Court to hear argument on claim of racial discrimination in jury selection

Amy Howe's Headshot
The Supreme Court Building is pictured on March 25, 2026.
(Nora Collins)

The Supreme Court will hear oral argument on Tuesday in Pitchford v. Cain, the case of a Mississippi man who contends that he was sentenced to death in violation of the Constitution’s ban on racial discrimination in jury selection. Terry Pitchford asserts that such a constitutional violation “undermines the foundational promise of equal justice under law.” But Mississippi counters that this is not one of the “narrow circumstances” in which federal courts can grant state prisoners post-conviction relief.

In 2006, Pitchford was convicted and sentenced to death for his role in the shooting death of a shopkeeper. Another man, Eric Bullins, fired the shots that killed Reuben Britt.

At Pitchford’s trial, the local district attorney, Doug Evans – whose conduct during jury selection led the Supreme Court in 2019 to throw out the conviction of another inmate, Curtis Flowers – eliminated four potential jurors, all of whom were Black.

Pitchford’s lawyers objected. They argued that Evans’ strikes violated the Supreme Court’s 1986 decision in Batson v. Kentucky, holding that the use of peremptory challenges (that is, challenges for any reason) to remove potential jurors based on race violates the Constitution. The state trial judge (who had also presided over Flowers’ case) rejected that contention, and Pitchford was ultimately tried before, and convicted by, a jury with just one Black juror, even though Grenada County, Mississippi, where the trial occurred, is 40% Black.

The Mississippi Supreme Court upheld Pitchford’s conviction and sentence. It concluded that Pitchford had forfeited his right to make his Batson claim because he had not offered any arguments to the trial court to rebut the race-neutral explanations that the prosecutor had offered for his strikes of the four potential Black jurors (such as that one potential juror was late to court and another had a relative who committed “similar offenses” to Pitchford).

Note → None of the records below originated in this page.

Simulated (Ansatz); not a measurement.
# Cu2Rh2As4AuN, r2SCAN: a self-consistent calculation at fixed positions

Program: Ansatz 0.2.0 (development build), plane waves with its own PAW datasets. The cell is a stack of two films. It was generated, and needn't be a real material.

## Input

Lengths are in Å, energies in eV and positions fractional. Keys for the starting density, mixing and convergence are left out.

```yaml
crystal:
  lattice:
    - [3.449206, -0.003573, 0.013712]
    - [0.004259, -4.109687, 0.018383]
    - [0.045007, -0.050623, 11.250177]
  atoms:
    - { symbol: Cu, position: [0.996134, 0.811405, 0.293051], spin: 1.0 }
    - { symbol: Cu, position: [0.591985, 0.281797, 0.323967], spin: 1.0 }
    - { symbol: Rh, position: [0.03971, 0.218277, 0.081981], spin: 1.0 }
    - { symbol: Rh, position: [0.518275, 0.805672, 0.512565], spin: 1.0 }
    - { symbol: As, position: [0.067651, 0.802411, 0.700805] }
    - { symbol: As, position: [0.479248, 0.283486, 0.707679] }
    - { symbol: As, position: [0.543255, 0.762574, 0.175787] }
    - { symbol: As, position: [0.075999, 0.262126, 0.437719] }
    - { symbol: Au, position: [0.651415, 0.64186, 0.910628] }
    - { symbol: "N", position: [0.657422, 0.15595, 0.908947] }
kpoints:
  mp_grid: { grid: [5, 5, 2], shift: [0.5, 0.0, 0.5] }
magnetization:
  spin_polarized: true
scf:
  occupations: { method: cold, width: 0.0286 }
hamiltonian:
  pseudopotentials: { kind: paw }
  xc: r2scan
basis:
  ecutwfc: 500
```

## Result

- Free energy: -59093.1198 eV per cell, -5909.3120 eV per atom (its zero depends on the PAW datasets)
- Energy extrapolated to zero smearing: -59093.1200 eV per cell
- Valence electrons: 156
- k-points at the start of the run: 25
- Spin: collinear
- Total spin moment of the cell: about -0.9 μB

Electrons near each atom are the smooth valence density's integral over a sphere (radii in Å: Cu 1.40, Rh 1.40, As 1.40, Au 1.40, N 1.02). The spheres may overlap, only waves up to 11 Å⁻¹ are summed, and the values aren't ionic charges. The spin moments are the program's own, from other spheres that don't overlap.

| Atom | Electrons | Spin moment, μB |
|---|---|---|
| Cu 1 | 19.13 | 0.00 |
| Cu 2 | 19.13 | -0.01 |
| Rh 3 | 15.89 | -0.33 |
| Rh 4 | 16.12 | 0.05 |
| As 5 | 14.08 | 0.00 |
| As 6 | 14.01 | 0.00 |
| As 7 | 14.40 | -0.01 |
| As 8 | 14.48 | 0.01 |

When Pitchford went to federal court in Mississippi to seek post-conviction relief, U.S. District Judge Michael Mills agreed with Pitchford that the juror strikes violated Batson. Mills ordered the state to either retry Pitchford within 180 days or release him.

The U.S. Court of Appeals for the 5th Circuit reversed. In its view, even if Mills was correct that Pitchford had not waived his right to make his Batson claim, Pitchford still had no right to relief under the Antiterrorism and Effective Death Penalty Act, the federal law governing post-conviction claims, because the relevant question was not whether the state court’s ruling was right or wrong but instead whether the decision was “an ‘objectively unreasonable’ application of a Supreme Court ‘holding[]’” – which, the court of appeals concluded, it was not.

Pitchford came to the Supreme Court in May, asking the justices to weigh in. In December, they agreed to decide whether, under AEDPA, the state supreme court’s determination that Pitchford had waived his right to rebut the prosecutor’s asserted race-neutral reasons for exercising strikes against four Black jurors was unreasonable.

In his brief at the Supreme Court, Pitchford urges the justices to send his case back so that he can be released or retried. He contends first that prosecutors violated Batson when they selected the jurors for his trial. Evans, Pitchford writes, used his peremptory strikes to remove 80% of the eligible Black jurors, but just 8.3% of the eligible white jurors. And when challenged, Pitchford says, Evans could not offer a credible explanation for his strikes.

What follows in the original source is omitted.